Walk into the inviting glass storefront of The Mandate Press and you will see a sign that reads:
This Is a Printing Office
Crossroad of Civilization
Refuge of all the Arts Against the Ravages of Time
Armory of Fearless Truth Against Whispering Rumor
Incessant Trumpet of Trade
From This Places Words May Fly Abroad Not to Perish on Waves of Sound
Not to Vary With the Writer’s Hand, but Fixed in Time Having Been
Verified by Proof
Friend You Stand on Sacred Ground
This is a Printing Office
Ben Webster, tattooed and bearded, greets you with a ready handshake and an easy smile. Ben’s interest about printing was sparked by a U of U Book Arts Program class. Around the same time, a friend told him about an old printing press sitting in his basement. That press had belonged to his friend’s dad. Ben bought the press, disassembled it, reassembled it, and his life as a printer was underway.
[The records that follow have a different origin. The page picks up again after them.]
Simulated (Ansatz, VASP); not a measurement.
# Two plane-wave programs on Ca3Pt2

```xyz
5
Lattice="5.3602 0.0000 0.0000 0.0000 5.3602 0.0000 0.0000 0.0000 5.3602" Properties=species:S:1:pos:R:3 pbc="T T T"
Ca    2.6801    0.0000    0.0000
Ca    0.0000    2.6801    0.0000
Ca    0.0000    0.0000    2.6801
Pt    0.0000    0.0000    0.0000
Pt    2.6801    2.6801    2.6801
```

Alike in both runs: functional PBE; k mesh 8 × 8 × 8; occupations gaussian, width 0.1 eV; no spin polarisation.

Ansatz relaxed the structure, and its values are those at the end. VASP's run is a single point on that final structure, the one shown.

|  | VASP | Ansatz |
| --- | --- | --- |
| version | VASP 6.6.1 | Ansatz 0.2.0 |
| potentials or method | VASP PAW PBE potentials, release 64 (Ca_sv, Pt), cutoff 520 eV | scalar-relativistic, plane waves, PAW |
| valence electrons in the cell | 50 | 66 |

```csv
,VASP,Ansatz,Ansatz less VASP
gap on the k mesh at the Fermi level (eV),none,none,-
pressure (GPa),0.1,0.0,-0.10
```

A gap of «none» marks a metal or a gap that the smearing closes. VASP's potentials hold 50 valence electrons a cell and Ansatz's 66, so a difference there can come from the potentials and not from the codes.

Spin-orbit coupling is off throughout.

He set up in an old Ducati dealership in downtown Salt Lake. The shop retains a warehouse feel and is decorated with eclectic furniture, antique presses and samples of the company’s work. It is a perfect setting for a business that combines art, machinery and innovative craftsmanship. “I grew up on a farm,” Ben says, “and saw a parallel between the presses and old farm equipment.”
The Mandate Press is the largest Utah letterpress operation. In letterpress printing, movable lead type is inked and pressed into paper to form an impression. The method Ben uses is not unlike the process Gutenberg used when he invented the first press in the fifteenth century.
His machines are antiques, some 100 years old. As the industry evolved from typesetting to offset printing, some old letterpress machines ended up in basements or garages. The presses’ gears, wheels and plates are a steampunk dream. A plaque attached to one press imparts craftsman pride: “Manufactured by the Challenge Machinery Co. Chicago USA For the Western Newspaper Union Salt Lake City, Utah.”
Ben credits Martha Stewart for the resurgence in letterpress printing. Her magazine featured letterpress invitations and created a demand. People loved the rough feel of the pressed images. Ironically, Ben says, old-time printers would have considered the impressions bad form. Their goal was a smooth surface.
In modern “boutique printing,” making the printing plates has been digitized. In the movable type process, each page is set up with individual lead letters and characters. Printers had multiple drawers for each typeface, or font, and size. Modern letterpress shop owners pride themselves on how little lead they keep in the shop.
At Mandate, the process begins with a digital file made into a negative and then, using a special machine and UV light, the negative is turned into a plate using a photopolymer. With adhesive on the back, the new plate is affixed to a metal base to achieve the right height to fit in the machines.
Ben loves working with the presses. He came up with the name for his business as he was thinking about the mandate of the people, their voice, and freedom of the press. “Presses gave people access to learning they never had before. Gutenberg’s printing press was the Internet of its day.” §
The Mandate Press is located at 1077 South Main.